Exploration of one of the most enigmatic mathematical law through lens of data science

Deval Shah
6 min readSep 15, 2017

--

Photo by Maciej Bledowski / Shutterstock

You might be wondering what this mysterious law could be ? It is existing everywhere around us and we are unaware about it.

Read the article to the end and believe me you will learn something really cool !

There is no rocket science required to understand this law, though the way this law appears time and again in varied independent domains is quite remarkable.

The law is immensely simple denoted by a very simple and elegant mathematical equation yet beholds one of the most important pattern occurrences of human history.

.

.

.

Zipf’s Law

Zipf’s Law was proposed by linguist George Kingsley Zipf describing the analogous pattern that appears in language.

Technical Description:-

Given a large corpus of natural language occurrences, the frequency of any word is inversely proportional to its rank in frequency table.

[Frequency is number of times a word appears in a given sample.For eg. if we are given a text file than frequency of any word in that text file is how many times does that word appear in that file.]

This law was proposed related to patterns seen in natural language corpus’s many times.

Let us understand what the above in description is trying to say :-

  1. The most appearing word in a corpus suppose has frequency f
  2. The second most appearing word would have frequency roughly f/2
  3. Then the third most appearing word would have frequency roughly f/3
  4. Then the fourth most appearing word would have frequency roughly f/4

and so on.

In general, Frequency = 1/Rank

What is astonishing is that this law holds true for almost all huge natural language corpus’s out there.For eg : Books,Religious scripts even temperature trends over past years etc.

If you have made this far you might be wondering what makes this simple mathematical law based on language patterns so special.Actually significant part of research done by mankind shows that zipf’s law appear almost everywhere

Let me show you some interesting graphs that will make to make it more clear.

Source:http://www.wordcount.org/main.php

The above image is from wordcount.org which holds archive of about an 86,800 most frequently used English words, ranked in order of commonness. Each word is scaled to reflect its frequency relative to the words that precede.The larger the word, the more we use it.The smaller the word, the more uncommon it is.

Wordcount data currently comes from the British National Corpus®, a 100 million word collection of samples of written and spoken language from a wide range of sources, designed to represent an accurate cross-section of current English usage.

  1. ‘The’ is most used english word.
  2. ‘Of’ is second most used english word.

and so on.

Visualize the pattern that runs through ..

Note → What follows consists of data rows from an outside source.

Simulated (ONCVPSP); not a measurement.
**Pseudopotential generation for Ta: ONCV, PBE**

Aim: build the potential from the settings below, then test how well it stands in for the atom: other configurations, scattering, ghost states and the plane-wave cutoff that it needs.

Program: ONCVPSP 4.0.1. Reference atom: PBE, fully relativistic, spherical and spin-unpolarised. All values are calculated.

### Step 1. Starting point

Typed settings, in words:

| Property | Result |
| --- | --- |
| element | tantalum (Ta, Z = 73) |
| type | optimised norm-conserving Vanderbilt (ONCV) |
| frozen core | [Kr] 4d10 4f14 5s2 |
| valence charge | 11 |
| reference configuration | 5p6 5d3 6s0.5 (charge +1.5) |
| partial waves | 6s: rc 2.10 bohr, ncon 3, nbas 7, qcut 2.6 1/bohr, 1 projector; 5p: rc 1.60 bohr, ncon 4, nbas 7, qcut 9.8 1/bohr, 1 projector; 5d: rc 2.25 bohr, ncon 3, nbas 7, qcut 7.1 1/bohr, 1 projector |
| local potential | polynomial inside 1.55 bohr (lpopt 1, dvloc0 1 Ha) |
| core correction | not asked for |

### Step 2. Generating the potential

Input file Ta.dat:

— — — — — — — — — — — — — — — — — — — — — — — — — — — — — — —

I decided upon coming across Zipf’s Law that I will confirm it on my own whether it hold’s true or not.

I wrote a Python script to run through some of the most random text corpus's I could find on internet from reputable sources to check whether the pattern holds in each one of them.

To my surprise, I was baffled to see that in every corpus I ran the script for plotting the frequency occurrences, Zipf’s Law stood true.

Before jumping into visualizations, look for the pattern prevailing related to frequency-rank and not for which word occurs the most.Also, notice that how varies the texts are that used for the experiment. All the corpus are picked randomly to avoid bias in results.

In all the results, there are some instances where it not always falls to 1/2 to its previous, which is fine because overall pattern approximates the nature.

Code | Corpus used for visualizations → Link

Visualizations Time :)

1. A Cruising Voyage Round the World

A classic English literature from 18th century.

Notice in every subsequent word the frequency is almost half to the previous word

2. Financial Crisis Inquiry Commission Report

3.The Mahabharata of Krishna-Dwaipayana Vyasa — Adi Parva. Translated into English Prose

Even a corpus not originally written in English holds the pattern perfectly.

4. PIRATES OF THE CARIBBEAN: DEAD MAN’S CHEST Script

Script

5. 2nd Presidential Debate between Donald Drumpf and Hillary Clinton.

6. Random Tweets

7. The Adventures of Sherlock Holmes by Sir Arthur Conan Doyle

8. NBA Facebook likes

It even holds true for number of likes given to each NBA Team.

Source : https://precisionlender.com/blog/general/zipfs-laws-lenders/

These visualizations give a glimpse about a law as simple as this, can exist in almost any domain existing in real world.

From statistics point of view, this law holds great importance.

How could it be that the intricate processes of normal human language production conspire to result in a frequency distribution that is so mathematically simple — perhaps “unreasonably” so (Wigner, 1960)?

This question has been a central concern of statistical language theories for the past 70 years. Derivations of Zipf’s law from more basic assumptions are numerous, both in language and in the many other areas of science where this law occurs

Principal of least effort, a theory developed in early 1900’s , was precursor to development of Zipf’s law.

Zipf’s Law is analogous to one of the most widely acclaimed economic principles ‘Pareto Principal’.

Pareto Principal

The principle states that 20% of the invested input is responsible for 80% of the results obtained. Put another way, 80% of consequences stem from 20% of the causes; this is also referred to as the “Pareto rule” or the “80/20 rule.”! — break — This principle serves as a general reminder that the relationship between inputs and outputs is not balanced. For instance, the efforts of 20% of a corporation’s staff could drive 80% of the firm’s profits. In terms of personal time management, 80% of your work-related output could come from only 20% of your time at work. In Pareto’s case, he used the rule to explain how 80% of the wealth is controlled by 20% of the country’s population.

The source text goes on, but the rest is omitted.